CREATE DOMAIN VALID_OFICE_ID INTEGER

CHECK (VALUE BETWEEN 11 AND 99)

then the OFFICES table definition could be modified to:

Define the OFFICES table and its columns.

CREATE TABLE OFFICES

(OFFICE VALID_OFFICE_ID NOT NULL,

CITY VARCHAR(15) NOT NULL,

REGION VARCHAR(10) NOT NULL,

MGR INTEGER,

TARGET MONEY,

SALES MONEY NOT NULL)

and the DBMS would automatically check any newly inserted rows to insure that their office numbers fall in the designated range. Domains are particularly effective when the same legal data values restrictions apply to many different columns within the database. In the sample database, office numbers appear in the OFFICES and the SALESREPS table, and the VALID_OFFICE_ID domain would be used to define the columns in both of these tables. In a real-world database, there may be dozens or hundreds of such columns whose data is drawn from the same domain.
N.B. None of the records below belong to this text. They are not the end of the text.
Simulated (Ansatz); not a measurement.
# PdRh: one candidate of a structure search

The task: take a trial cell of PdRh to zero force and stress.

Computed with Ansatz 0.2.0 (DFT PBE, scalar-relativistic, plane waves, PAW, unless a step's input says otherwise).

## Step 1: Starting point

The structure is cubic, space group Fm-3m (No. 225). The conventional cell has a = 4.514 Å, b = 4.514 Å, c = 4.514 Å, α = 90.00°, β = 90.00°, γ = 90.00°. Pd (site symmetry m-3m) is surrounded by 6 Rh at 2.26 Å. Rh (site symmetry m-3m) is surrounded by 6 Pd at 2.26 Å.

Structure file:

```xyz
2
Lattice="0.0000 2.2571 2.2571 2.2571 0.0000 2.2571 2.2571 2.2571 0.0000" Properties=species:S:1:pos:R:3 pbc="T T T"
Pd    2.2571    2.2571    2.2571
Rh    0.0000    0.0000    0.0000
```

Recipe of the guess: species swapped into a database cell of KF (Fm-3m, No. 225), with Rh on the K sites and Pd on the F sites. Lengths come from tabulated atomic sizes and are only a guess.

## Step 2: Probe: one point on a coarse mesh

1.2. Missing and Default Values

The definition of each column within a table tells the DBMS whether the data for the column is allowed to be missing—that is, whether the column is allowed to have a NULL value. In most of the major DBMS brands and in the SQL standard, the default is to allow missing data for a column. If the column must contain a legal data value for every row of a table, then its definition must include the NOT NULL clause. The Sybase DBMS products and Microsoft SQL Server use the opposite convention, assuming that NULL values are not allowed unless the column is explicitly declared NULL or the default nullability mode defined for the database is set to allow NULLs by default.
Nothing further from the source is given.